Elon University President Leo M. Lambert and Student Government Association President Joe Incorvia offered gratitude Tuesday to dozens of employees who worked around the clock this year to keep the university running at the height of winter storms.

How bad was the weather that disrupted campus operations this winter? Consider the following:

  • Staff members from the Elon University Physical Plant team logged 3,000 hours of extra work to clean up the campus on multiple occasions.
  • From a March ice storm alone, workers collected 4,000 cubic yards of debris, enough to fill 133 large dumpsters.
  • Workers spread 21 tons of deicer on sidewalks throughout campus between January and March.

They worked long hours when their own families were affected by the weather, helping to preserve the essential functions of a university with 6,300 students and more than 1,200 full-time employees by shoveling sidewalks, plowing parking lots and clearing dangerous tree limbs from overhead.

And at College Coffee on May 6, 2014, Elon University President Leo M. Lambert and Student Government Association President Joe Incorvia praised those unwavering efforts.

Elon University President Leo M. Lambert delivered his May 6 remarks to Physical Plant workers in front of a campus building undergoing repairs from a tree that toppled into it during a March ice storm.

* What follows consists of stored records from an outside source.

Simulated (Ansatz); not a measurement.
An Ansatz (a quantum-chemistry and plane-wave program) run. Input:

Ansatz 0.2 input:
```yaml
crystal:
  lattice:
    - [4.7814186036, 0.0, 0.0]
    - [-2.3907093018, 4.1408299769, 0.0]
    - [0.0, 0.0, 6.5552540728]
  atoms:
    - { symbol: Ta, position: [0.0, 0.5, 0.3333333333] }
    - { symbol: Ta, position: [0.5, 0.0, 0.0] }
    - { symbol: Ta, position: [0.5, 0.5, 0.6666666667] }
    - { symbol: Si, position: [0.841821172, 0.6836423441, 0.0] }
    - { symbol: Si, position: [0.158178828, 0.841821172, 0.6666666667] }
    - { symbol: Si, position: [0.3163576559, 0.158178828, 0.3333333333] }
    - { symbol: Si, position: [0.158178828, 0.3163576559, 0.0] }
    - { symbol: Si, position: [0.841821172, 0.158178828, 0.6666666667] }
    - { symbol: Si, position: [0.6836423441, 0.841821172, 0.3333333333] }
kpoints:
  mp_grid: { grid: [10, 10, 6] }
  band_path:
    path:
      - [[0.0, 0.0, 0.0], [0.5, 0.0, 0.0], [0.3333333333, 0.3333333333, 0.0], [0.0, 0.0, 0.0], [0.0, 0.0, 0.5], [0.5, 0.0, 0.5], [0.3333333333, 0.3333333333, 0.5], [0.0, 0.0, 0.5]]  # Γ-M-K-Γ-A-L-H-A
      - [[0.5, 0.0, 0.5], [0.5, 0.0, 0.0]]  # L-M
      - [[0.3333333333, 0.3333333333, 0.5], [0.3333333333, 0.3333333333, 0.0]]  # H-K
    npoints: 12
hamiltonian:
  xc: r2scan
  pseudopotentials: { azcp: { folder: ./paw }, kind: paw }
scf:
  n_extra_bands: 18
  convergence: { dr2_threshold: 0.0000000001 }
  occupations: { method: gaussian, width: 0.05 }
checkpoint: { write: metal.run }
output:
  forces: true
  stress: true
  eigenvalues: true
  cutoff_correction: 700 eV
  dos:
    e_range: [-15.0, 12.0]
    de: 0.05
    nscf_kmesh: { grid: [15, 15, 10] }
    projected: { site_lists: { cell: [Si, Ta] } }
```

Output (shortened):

“We have gathered here this morning our wonderful, wonderful Physical Plant staff,” Lambert told hundreds of students, faculty and staff gathered at Phi Beta Kappa Plaza. “They did yeoman's work keeping us safe and the university running during this difficult winter.”

Lambert noted that 91 percent of Physical Plant staff members also have made contributions to the university over the past year to enrich the educational experiences of the same students protected and aided by their work, which Lambert said "speaks to the spirit of this community."

"This is a very special and wonderful group of people," he said.

The university closed in the wake of two storm systems that dumped snow and ice across central North Carolina. In early March, one storm disrupted operations for three days, and lengthy power outages away from campus lead to the temporary closure of some residence halls.

The same storm toppled a giant oak tree into the Academic Village’s Belk Pavilion, where ongoing repairs served as a backdrop to Lambert and Incorvia’s remarks.

“They work day in and day out so that we can enjoy campus and so we can enjoy the experiences we all have here,” said Incorvia, describing workers who "rise above expectations and go beyond their call of duty on a daily basis" to keep the campus beautiful and functional. “Show them that we appreciate what they do for us every single day. They are truly the unsung heroes of our campus and without them, Elon would not be the place we call home and would not be the place we have grown accustomed to.”

Michael Laplaca, assistant sports turf manager for Elon University, spoke on behalf of his Physical Plant colleagues during a special recognition program at the university's May 6 College Coffee.

Dozens of Physical Plant workers, many wearing monogrammed maroon knit shirts, attended the special recognition.

Elon alumnus Michael Laplaca, the assistant sports turf manager for the university, responded for his colleagues following the presidents’ remarks and the unfurling of a “thank you” banner containing hundreds of student signatures.

“On behalf of the entire Physical Plant, we would just like to say thank you for this fantastic recognition,” Laplaca said, “and long live Elon!”